The ‘Mean New Deal’ Gutting Middle Class America

Gas prices hit the highest levels of the year last week. Nationally, a gallon of gas is averaging almost $4.00 while in California, it has eclipsed $6.00 for Premium. The price of diesel is also rising along with jet fuel.

The general reasons provided for the price surge are crude oil production cuts by Saudi Arabia, the War in Ukraine and, of course, the weather. Essentially, we have a high demand and low supply dynamic. But why?

It’s no secret that Joe Biden has declared war on oil and gas. The White House just canceled drilling leases on hundreds of thousands of acres in Alaska, and has actively engaged in shutting down oil refineries and delaying permits for pipelines.
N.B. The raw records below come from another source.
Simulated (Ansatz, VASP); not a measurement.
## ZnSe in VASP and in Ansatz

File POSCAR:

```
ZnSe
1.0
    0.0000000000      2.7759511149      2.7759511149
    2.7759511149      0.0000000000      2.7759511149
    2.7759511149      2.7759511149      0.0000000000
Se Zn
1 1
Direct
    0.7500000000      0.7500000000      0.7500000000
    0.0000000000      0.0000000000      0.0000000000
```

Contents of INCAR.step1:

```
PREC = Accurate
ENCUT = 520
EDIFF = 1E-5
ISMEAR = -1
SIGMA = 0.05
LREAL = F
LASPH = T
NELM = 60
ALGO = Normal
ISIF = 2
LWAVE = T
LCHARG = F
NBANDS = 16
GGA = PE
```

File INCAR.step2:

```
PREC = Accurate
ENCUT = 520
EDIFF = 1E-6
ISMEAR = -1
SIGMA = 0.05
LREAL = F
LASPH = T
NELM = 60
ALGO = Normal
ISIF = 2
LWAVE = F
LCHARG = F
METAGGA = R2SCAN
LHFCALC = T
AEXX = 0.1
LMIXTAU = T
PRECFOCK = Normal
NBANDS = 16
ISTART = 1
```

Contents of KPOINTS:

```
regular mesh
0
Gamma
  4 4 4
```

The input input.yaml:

While this may please his green activist base, rising gas prices fuel inflation and drain purchasing power from the economy. Soaring energy costs, in general, have a broad impact on American industry, commerce, supply chains and disproportionately impact American families.

Back in 2019, the so-called ‘Green New Deal’ was introduced to address the climate crisis. It stipulated that U.S. greenhouse gas emissions be brought to net zero and that 100% of America’s power be derived through only clean, renewable, and zero-emission energy by the year 2030. And much like FDR’s New Deal, it also calls for job guarantees for all Americans.

While the bill failed to pass the Senate in 2019, it was re-introduced in April of this year — and many claim its directives are alive and well as billions of federal dollars have been invested in clean energy. Sweeping climate measures across the country are mandating a shift away from fossil fuels and scores of coal, oil and gas employees have been put out to ‘green pastures’ — as collateral damage in the frantic push to switch to renewables now.

Some think tanks put the cost of implementing the “deal” at almost $100 trillion dollars. Others claim it will crush an already fragile U.S. economy and even the man who coined the term ‘Green New Deal’ back in 2007, Thomas Friedman, realized that it was going to be expensive, disruptive, and result in much, much higher energy and fuel prices.

Higher fuel costs are economically pervasive — and not only impact workers, commuters, and businesses but also the transportation of goods like food, clothing, and household products. This drives up prices in an environment where the Fed has already raised interest rates at the fastest pace in history, in an effort, to keep inflation down.

Back in the 1970’s, 1980’s and 1990’s, it was soaring inflation fueled by rising energy prices that pushed the country into a recession.

But despite the threat to the economy, the administration is not retreating from its climate mandates. While “The Green New Deal” failed to win Congressional approval, President Biden is using executive authority to now create an American Climate Corps, a program that very much echoes the New Deal and employs some 20,000 young people to combat climate change. The program was initially included in the Inflation Reduction Act at a cost of $30 billion dollars but was subsequently dropped to gain passage. The administration has declined to share the current cost of the program or the latest source of funding.

According to a June 2023 Pew Research survey, most Americans are in favor of investing in new energy sources, but less than a third support abandoning traditional fossil fuels altogether and most don’t believe we’re ready to switch to fully green sources right now.

“Only 31% of Americans currently support phasing out the use of fossil fuel energy sources altogether. Another 32% say the U.S. should eventually stop using fossil fuels, but don’t believe the country is ready now. And 35% think the U.S. should never stop using fossil fuels to meet its energy needs.”

According to the International Energy Agency, fossil fuels still account for more than 80 percent of global energy production.

Rising gas prices disproportionately impact middle- and lower-income Americans. It is an added burden to those already struggling to put food on the table and gas in their cars. It is a financial drain for the many who are in retirement or live on fixed income and can’t afford a new electric vehicle.

According to the Wilson Center, which provides nonpartisan insights on global affairs, the transition to renewable energy presents extreme infrastructure challenges as well as energy generation, transmission, and storage complexities. None of these issues have not been solved or resolved.

The reality is, that a full transition to green energy to achieve the climate utopia of The Green New Deal could take decades.

This makes forced electrification in the current economy seem at the very least tone deaf and at the very worst callous when so many are struggling. In the meantime, the global economy is on the hook for the billions earmarked for clean energy as higher oil prices cripple growth and fuel inflation … pushing up the cost of farming, manufacturing and production and the price of food, energy, and transportation — impacting everything from weekly groceries to an Uber ride.

Alas, the administration continues to hand out ‘green’ electric fiddles fully oblivious to what most Americans want or need — while the economy burns.